VIBURNUM ACERIFOLIUM.—Dockmackie. New England to Carolina, 1736. This is one of the handsomest members of the family, being of slender growth and compact and neat in habit. It grows to fully 4 feet in height, and is well supplied with neatly three-lobed leaves, these in the autumn turning to a deep crimson. The flowers, too, are highly ornamental, being borne in fair sized clusters, and white or yellowish-white. It is a very desirable and beautiful plant, quite hardy, and of free growth in any fairly rich soil.

V. AWAFUKII.—Japan, 1842. This is another rare and beautiful plant, of neat habit, and producing an abundance of showy white flowers, that are, however, seldom produced in this country.

V. DAHURICUM.—Dahuria, 1785. This is a charming hardy species, which in May and June is covered with numerous umbels of showy white flowers. It forms a rather spreading bush of 6 feet or 8 feet high, with gray downy branches, and neat foliage. The berries are oval-oblong, red at first, but becoming black and faintly scented when fully ripe.

V. DENTATUM.—Arrowwood. A native of the United States, 1763. This can be recommended as a distinct and beautiful shrub, with cymes of white flowers that are produced in plenty. The leaves are dark green, smooth, and shining, and strongly veined, while the bark is ash-coloured, and the berries bright blue.

V. LANTANA.—Wayfaring Tree. Europe (Britain). This is a native species of large bush, or almost tree growth, with rugose, oblong, serrulated leaves, and large, flat cymes of white flowers appearing in May and June. The whole tree is usually covered with a scaly tomentum, while the fruit is a black flattened drupe.

V. LENTAGO.—Sheepberry and Sweet Viburnum. North America, 1761. This resembles our native V. Lantana, with dense clusters of white blossoms succeeded by black berries.

V. MACROCEPHALUM (syn V. Fortunei).—China, 1844. This is a Chinese species, but one that cannot be depended on as hardy enough to withstand our most severe winters. It has very large heads or panicles of white neutral flowers. Against a sunny wall and in a cosy nook it may occasionally be found doing fairly well, but it is not to be generally recommended.

V. NUDUM.—American Withe Rod. Canada to Georgia, 1752. This is also worthy of being included in a selection of these shrubs.

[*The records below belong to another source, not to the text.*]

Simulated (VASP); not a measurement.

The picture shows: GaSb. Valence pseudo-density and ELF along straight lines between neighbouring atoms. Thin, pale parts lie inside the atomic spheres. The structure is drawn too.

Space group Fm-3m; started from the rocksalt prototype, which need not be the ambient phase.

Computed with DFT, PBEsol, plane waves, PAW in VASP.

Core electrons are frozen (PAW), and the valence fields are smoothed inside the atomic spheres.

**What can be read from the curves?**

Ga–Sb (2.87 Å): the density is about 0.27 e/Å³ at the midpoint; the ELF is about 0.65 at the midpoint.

V. OPULUS.—Guelder Rose. A native shrub of great beauty, whether in foliage, flower, or fruit. The leaves are variously lobed or deeply toothed, large and handsome, and the flower heads of good size, flat, and composed of a number of small flowers, the outer only being sterile. Individually the flowers are dull and inconspicuous, but being produced in amazing quantity, they have a very pleasing and effective appearance. The great bunches of clear pinky berries render a fair-sized plant particularly handsome and attractive, and for which alone, as also beauty of autumnal foliage, the shrub is well worthy of extensive culture. It grows fully 15 feet high, and may frequently be seen as much through. V. Opulus sterilis (Snowball Tree) is one of the commonest occupants of our shrubberies, and a decidedly ornamental-flowering shrub. The large, almost globular flower heads hanging from every branch tip, are too well-known to require description, and have made the shrub one of the most popular in ornamental planting.

V. PAUCIFLORUM is a native of cold, moist woods from Labrador to Alaska, and may best be described as a miniature V. Opulus. It rarely grows more than 4 feet high, with small cymes of flowers, that are devoid of the neutral flowers of that species.